Transition Strategies for Legacy Assets

Several fundamental techniques are now emerging as the basis of a value recovery program in a hybrid environment. As the following sections illustrate, most of these tactics rely on breaking large applications into smaller components and then reengineering or reconditioning them.

■ Reverse Engineering — Automated tools help raise a system to a higher level of abstraction by, for example, deriving a system specification or requirements model from existing code and data. This technique may create a new baseline for incorporating enhancements and enabling future code regeneration. It also facilitates traditional maintenance by enhancing developers' understanding of the system.

■ Package (i.e., Components) — Standard COTS (commercial off-the-shelf) packages such as word processors, spreadsheets, work-flow engines, and graphics libraries can provide critical components for hybrid solutions.

■ Components — Partitioning legacy systems or legacy programs into smaller components lets IS staff phase out or replace a system one piece at a time. Some code analysis tools help with this task, but the conceptual commitment to modularity and reuse is more important than particular tools.

■ Rationalization and Restructuring — Cleaning up existing code by eliminating redundancy, instituting standards, improving structure, and updating documentation simplifies maintenance and enhancement. This is frequently the first step in a legacy strategy.

■ Conversion and Rehosting — Rehosting involves moving legacy applications — untouched — onto client/server platforms. This approach not only promises potentially lower costs but also enables multiple application components to be more seamlessly integrated into a solution for the business user.

■ Architectural Layers — Layering separates the various components of an application, such as presentation/user interface, application logic, data access level, and communications.

■ Wrappering — Creating a software wrapper to encapsulate and modularize legacy components enables them to coexist and communicate with object-oriented components. A function server lets the legacy code send and receive object-oriented messages. In this way, wrappering positions legacy code to provide continuing value and to be reused in future systems.

■ Forward Regeneration — Automated tools help developers regenerate code based on modified higher-level abstractions rather than modifying the code directly. This technique may be used after reverse engineering, or if the original system was developed through code generation.

■ Surround — Creating additional functionality and data components around the legacy system, but without modifying the system itself, allows legacy components to be phased out as the surrounding components supplant the legacy functions.

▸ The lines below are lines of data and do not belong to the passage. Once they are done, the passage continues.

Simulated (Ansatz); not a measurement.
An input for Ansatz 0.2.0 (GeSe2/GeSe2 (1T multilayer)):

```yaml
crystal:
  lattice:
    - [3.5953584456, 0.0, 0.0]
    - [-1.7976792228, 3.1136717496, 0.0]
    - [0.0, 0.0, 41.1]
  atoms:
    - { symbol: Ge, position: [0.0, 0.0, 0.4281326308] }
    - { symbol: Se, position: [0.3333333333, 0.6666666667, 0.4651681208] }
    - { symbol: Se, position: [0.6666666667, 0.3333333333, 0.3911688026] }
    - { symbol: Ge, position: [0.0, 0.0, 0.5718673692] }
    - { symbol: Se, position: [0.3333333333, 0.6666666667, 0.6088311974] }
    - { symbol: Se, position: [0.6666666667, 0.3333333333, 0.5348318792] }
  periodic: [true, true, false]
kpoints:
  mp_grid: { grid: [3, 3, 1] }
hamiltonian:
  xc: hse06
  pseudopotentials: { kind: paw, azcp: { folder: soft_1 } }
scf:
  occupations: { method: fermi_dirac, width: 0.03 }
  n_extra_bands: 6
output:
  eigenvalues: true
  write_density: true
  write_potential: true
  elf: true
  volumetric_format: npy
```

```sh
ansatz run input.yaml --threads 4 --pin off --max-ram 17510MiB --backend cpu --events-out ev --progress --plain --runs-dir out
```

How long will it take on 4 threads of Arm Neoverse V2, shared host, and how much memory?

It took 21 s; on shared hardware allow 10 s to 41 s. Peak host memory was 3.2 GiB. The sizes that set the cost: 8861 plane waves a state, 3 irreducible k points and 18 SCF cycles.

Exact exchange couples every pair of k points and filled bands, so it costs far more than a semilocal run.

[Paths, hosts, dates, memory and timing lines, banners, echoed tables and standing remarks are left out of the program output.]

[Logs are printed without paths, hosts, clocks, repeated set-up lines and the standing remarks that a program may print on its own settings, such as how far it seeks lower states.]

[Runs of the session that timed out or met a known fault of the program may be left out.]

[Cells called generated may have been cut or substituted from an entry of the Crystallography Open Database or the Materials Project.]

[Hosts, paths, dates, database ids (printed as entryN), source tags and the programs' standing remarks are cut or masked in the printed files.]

■ Data Warehouse — Whereas surround strategies put new functionality in front of legacy systems and integrate at the desktop level, warehouses integrate the data behind legacy applications.

■ Maintenance and Enhancement — As the section on transforming the IS organization will illustrate, leading practitioners are rethinking the traditional approach to managing the evolution of legacy assets even in the areas of maintenance and enhancement.

■ New Development — Best-practice models and capability maturity assessment help chart a course to better results and productivity in new applications development.

■ Package Replacement — Software packages often replace a legacy system, especially if it is used for nondifferentiating basic support applications. COTS application packages may also be used in a surround approach.

■ Outsourcing: Long-Term or Transitional — Because it can be cost-effective under the right circumstances to identify a clearly definable task and outsource it, IS managers should consider outsourcers in the enhancement, redevelopment, or replacement phases of a legacy strategy.

These transition techniques are certainly not stand-alone mechanisms. Not only is there overlap among the various techniques, but they also interact with each other to produce more finely tuned results. IS managers should carefully assess the techniques in a given situation as part of the overall project plan.